RANKED! Our Favorite Movie Theater Chains
Photo: izusek (Getty Images)
Are movie theaters an endangered species that will be extinct in a couple of generations or will there always be a place for the shared movie-going experience? This debate has been raging on for decades since the advent of television in the 1950s, and in subsequent decades with the introduction of cable television, video games, and now Netflix.

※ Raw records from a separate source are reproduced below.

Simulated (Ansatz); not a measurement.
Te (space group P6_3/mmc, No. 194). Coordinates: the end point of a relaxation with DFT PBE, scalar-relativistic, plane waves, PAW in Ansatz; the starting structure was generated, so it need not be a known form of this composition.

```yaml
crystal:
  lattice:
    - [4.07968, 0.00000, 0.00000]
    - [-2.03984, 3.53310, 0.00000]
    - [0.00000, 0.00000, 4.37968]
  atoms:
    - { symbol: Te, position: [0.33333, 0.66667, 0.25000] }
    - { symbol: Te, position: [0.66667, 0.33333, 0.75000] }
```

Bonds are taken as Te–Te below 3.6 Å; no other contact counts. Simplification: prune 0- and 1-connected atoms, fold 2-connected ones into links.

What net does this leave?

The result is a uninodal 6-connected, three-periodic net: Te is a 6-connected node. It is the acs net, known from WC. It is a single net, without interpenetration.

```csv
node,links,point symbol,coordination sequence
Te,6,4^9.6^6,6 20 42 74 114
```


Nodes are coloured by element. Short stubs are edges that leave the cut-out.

Despite all these viable entertainment threats, the movie box office has actually grown over the years. The final total for the 2018 domestic box office was the biggest ever at $11.85 billion, according to comScore. Obviously, the death of the movie theater has been greatly exaggerated. Sure, we may not be going to as many films but we’re still shelling out a lot of money to go see event movies such as Jordan Peele’s Us most recently proved.
So what are the best theaters to go to? Well, we did the leg work for you and ranked our favorite movie chains.
6. AMC Theatres
Think of AMC as your local mall full of phone-addled teens, napping geriatrics, and sticky floors. In other words, there’s something for everyone, but if you want a unique experience, go somewhere else. Founded in 1920, AMC is now the largest movie theater chain in the world. The Kansas-headquartered company has introduced many theater-going innovations that have become standard today such as stadium-style seating, adjustable armrests, and loyalty programs. Their latest venture, AMC Stubs A-List, is a $19.95 a month subscription service that allows members to see up to three movies per week. The program was introduced after the ground-breaking Movie Pass crashed and burned. Stubs A-List has thrived, exceeding expectations with over 700,000 subscribers in just over a year.
5. Regal Cinemas
Chances are you’ve spent time and money at one of the three main Regal theater brands (Regal Cinemas, Edwards Theatres, and United Artists Theatres). The second-largest theater circuit in the U.S. offers all the good and bad of your typical movie-going experience, stressing convenience over uniqueness.
Photo: Regal Cinemas
4. Cinemark Theatres
Cinemark is another big global theater chain whose brands include Century Theatres, CinéArts, Rave, Tinseltown, and XD. While their aforementioned specialty theaters offer a nice niche service for film fanatics, the overall experience is meant for a broad, family-friendly audience.
3. Landmark Theatres
The nation’s largest cinema chain devoted to independent films has been revived over the past decade with 252 screens in 52 theaters. Among them are some of the most notable theaters in movie history, including their flagships The Landmark on Pico Boulevard in Los Angeles and The Landmark at 57 West in New York City. Offering a sophisticated (some might say stuffy) experience, the art-house cinema is a throwback to when movies were about a shared human experience rather than sensory overload.
Photo: Landmark Theatres
2. ArcLight Cinemas
Imagine a movie theater where you never have to deal with cellphones, crying babies, nor commercials? ArcLight offers all of that plus first-class amenities like a full bar, fine dining, filmmaker Q&As, reserved-seating, self-serve kiosks, and standby ushers who oversee quality control. Sure, you pay a couple more bucks, but it's worth every penny, as the Pacific Theatre-owned chain offers the best sight and sound technology and curated movies ranging from Hollywood blockbusters to indie documentaries. The specialty brand is slowly growing outside of California with openings in Chicago, Boston, and more.
Photo: ArcLight Cinemas
1. Alamo Drafthouse Cinema
If movie theaters survive in the next 30 years, they will probably look a lot like the Alamo Drafthouse. While other theater chains are closing or trying to re-brand, the Austin-based cinema chain is growing exponentially. Their winning formula is simple. They appeal to cinephiles, film geeks, and average consumers with a fun approach that is inclusive rather than exclusive. In addition, each Alamo Drafthouse offers a unique experience that captures its host city, while maintaining the theater etiquette and spirit of the brand.